The capacitor holder 23, which holds the film capacitors 22, is
coupled to the side of the coupling base 31 that is opposite to the
end wall 12a of the suction housing member 12.
[0020] A plurality of bosses 31f (only one shown in FIG. 1)
projects from the surface of the coupling base 31 that is opposite
to the end wall 12a of the suction housing member 12. Bolts B1 are
inserted through the cover 13 and engaged with the corresponding
bosses 31f to fasten the coupling base 31 to the cover 13.
Accordingly, the cover 13, the coupling base 31, and the motor
driving circuit 20 are combined to form a module. A bolt B2 fastens
the cover 13, which is combined with the coupling base 31 and the
motor driving circuit 20, to the suction housing member 12.

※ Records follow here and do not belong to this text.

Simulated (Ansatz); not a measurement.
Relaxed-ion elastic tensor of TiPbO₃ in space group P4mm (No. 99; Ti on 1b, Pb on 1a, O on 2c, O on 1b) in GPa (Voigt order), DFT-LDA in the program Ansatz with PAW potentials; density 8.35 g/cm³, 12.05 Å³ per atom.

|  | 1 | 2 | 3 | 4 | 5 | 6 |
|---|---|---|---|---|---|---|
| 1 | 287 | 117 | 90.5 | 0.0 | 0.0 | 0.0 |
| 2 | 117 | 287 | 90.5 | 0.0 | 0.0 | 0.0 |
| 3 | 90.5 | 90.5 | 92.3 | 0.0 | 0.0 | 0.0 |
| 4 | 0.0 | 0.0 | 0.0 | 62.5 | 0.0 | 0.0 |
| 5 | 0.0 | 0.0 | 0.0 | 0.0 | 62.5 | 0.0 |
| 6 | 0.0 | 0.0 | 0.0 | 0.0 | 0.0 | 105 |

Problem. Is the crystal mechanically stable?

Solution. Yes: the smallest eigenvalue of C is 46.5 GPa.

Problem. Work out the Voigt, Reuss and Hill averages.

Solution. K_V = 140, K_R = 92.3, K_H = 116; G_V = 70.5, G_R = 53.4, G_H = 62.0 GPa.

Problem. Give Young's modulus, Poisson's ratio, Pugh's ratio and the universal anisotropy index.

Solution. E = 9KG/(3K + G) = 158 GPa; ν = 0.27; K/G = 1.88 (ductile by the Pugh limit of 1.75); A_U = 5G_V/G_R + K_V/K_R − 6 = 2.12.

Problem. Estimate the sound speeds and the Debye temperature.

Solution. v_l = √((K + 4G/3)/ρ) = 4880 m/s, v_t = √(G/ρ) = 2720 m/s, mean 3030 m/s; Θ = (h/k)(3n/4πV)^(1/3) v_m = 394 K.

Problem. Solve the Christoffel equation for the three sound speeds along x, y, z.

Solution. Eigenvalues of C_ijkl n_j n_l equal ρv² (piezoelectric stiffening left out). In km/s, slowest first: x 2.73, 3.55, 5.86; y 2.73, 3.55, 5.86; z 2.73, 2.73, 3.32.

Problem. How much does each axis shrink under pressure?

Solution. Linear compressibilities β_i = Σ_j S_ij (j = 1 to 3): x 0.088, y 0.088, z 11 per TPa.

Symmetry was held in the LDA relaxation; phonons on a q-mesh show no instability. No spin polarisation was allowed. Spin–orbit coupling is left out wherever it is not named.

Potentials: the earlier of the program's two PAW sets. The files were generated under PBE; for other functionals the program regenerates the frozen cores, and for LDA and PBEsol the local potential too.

[0021] As shown in FIGS. 2 and 3, each film capacitor 22 is
arranged such that the projection direction (the direction of arrow
X1) of the leads 22a from the side surface 22e and the mounting
surface 21a of the circuit board 21 are parallel with each other.
Each lead 22a is bent toward the mounting surface 21a of circuit
board 21.
[0022] The capacitor holder 23 includes a plurality of
accommodation portions 23a, each of which accommodates the
corresponding film capacitor 22. Each accommodation portion 23a
includes a hollowed polygonal shape having a side wall 23e as one
side, which covers the corresponding side surface 22e of the film
capacitor 22 such that the accommodation portion 23a surrounds four
sides of the corresponding film capacitor 22.
[0023] As shown in FIG. 4, the side wall 23e of the capacitor
holder 23 includes a plurality of through-holes 23h, which open
through each of the first end surface 231 of the side wall 23e
facing the circuit board 21 and the second end surface 232 of the
side wall 23e opposite to the first end surface 231 and guide the
corresponding leads 22a toward the portions of the circuit board 21
to which the leads 22a are to be connected.
[0024] As shown in FIGS. 2 and 3, each accommodation portion 23a of
the capacitor holder 23 includes a plurality of first retaining
pieces 25. The first retaining pieces 25 extend at positions facing
the circuit boards 21, and engage with the end surface of the
corresponding film capacitor 22 opposite to the coupling base 31.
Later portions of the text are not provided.